Our balance sheet is again healthy, with receivables at 31 days outstanding versus 32 days outstanding at 12/31/07 and a debt to total capitalization ratio of 50%.
Also in the first quarter we hedged $80 million of our debt for five years at a blended fixed rate of about 3.6% plus the credit facility spread.
Now we'll turn to Harry for more details on the quarterly operations.
As you've heard from the other public companies, the downturn in the housing construction market has had a significant negative impact on C&D landfill revenue and C&D roll off activity. I'd estimate that it's probably had about a $3 million negative revenue impact on our Q1 revenue results.
However, I'm also cautiously optimistic that things have definitely bottomed out and that they're holding steady, and I base this on the number of C&D roll-off services in April, which was the most number of services since November of '07. And also encouraging is the following leading indicator: The number of deliveries, roll-off container deliveries, was up 17% over March, and return to stock containers declined by 3%.

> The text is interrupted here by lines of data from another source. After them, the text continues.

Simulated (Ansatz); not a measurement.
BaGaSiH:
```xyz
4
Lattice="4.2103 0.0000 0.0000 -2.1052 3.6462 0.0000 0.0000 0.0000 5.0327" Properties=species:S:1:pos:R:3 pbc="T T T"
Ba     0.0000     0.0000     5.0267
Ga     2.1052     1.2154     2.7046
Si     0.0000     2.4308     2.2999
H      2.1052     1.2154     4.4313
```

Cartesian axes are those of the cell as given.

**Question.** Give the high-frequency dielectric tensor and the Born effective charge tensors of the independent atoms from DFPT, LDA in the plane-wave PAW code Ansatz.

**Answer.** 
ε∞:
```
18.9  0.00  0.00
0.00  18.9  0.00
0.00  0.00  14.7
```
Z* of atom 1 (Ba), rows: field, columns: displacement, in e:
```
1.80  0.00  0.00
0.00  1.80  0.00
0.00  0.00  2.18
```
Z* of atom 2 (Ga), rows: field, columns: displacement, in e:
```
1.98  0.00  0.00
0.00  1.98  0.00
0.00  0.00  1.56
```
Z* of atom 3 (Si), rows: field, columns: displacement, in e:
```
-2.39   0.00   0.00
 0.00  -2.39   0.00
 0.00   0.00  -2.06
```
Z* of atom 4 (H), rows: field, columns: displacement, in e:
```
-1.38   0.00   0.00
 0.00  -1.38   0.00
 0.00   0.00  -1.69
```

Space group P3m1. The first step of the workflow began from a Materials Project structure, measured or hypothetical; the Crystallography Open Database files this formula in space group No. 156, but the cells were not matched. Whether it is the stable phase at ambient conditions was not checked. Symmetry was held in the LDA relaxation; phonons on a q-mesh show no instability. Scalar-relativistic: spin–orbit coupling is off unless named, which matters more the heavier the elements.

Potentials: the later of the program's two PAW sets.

And I'd also like to highlight some specific markets. Our Raleigh-Durham C&D roll-off operation, it's primarily focused on commercial construction and their YTD results are actually ahead of last year's. However, if you look along the Coast from Tidewater down to Charleston, the C&D roll-off work is really not showing any signs of improvement or getting really any worse, for that matter.
The commercial construction in Atlanta is a real bright spot. February was the bottom. We are seeing steady increases in C&D tonnage at Safeguard Landfill. And Safeguard Landfill, if you'll recall, is totally dependent upon third parties for their tonnage. In fact, April's tonnage at Safeguard was up 17% from March.
Now due to the fact that the western suburbs have bedroom communities, the C&D roll-off activity over there is primarily limited to housing construction and demotion, and to date this is still a very soft market and we have not seen a turnaround. All of our Atlanta collection operations and Grady Road Landfill and Safeguard, they all continue to show steady but sustainable improvement.
So it's anything but doom and gloom. For the most part, the competition is still pricing permanent work in a very rational manner, and I believe the primary reason for this is that we're facing very high industry specific inflation for our cost of goods sold. Diesel, just as an example, diesel prices rose from $2.80 a gallon on October 1 to over $4.00 in just this recent work.
The purchase cost of vehicles has been rising by 10% or more each as a result of unprecedented steel price increases and the cost of clean air technology designed to meet the new federal emissions laws. The cost of steel containers and residential plastic carts has also been climbing much more rapidly than the general inflation rate. And of course, the driver maintenance technician shortage has also driven up wage expectations.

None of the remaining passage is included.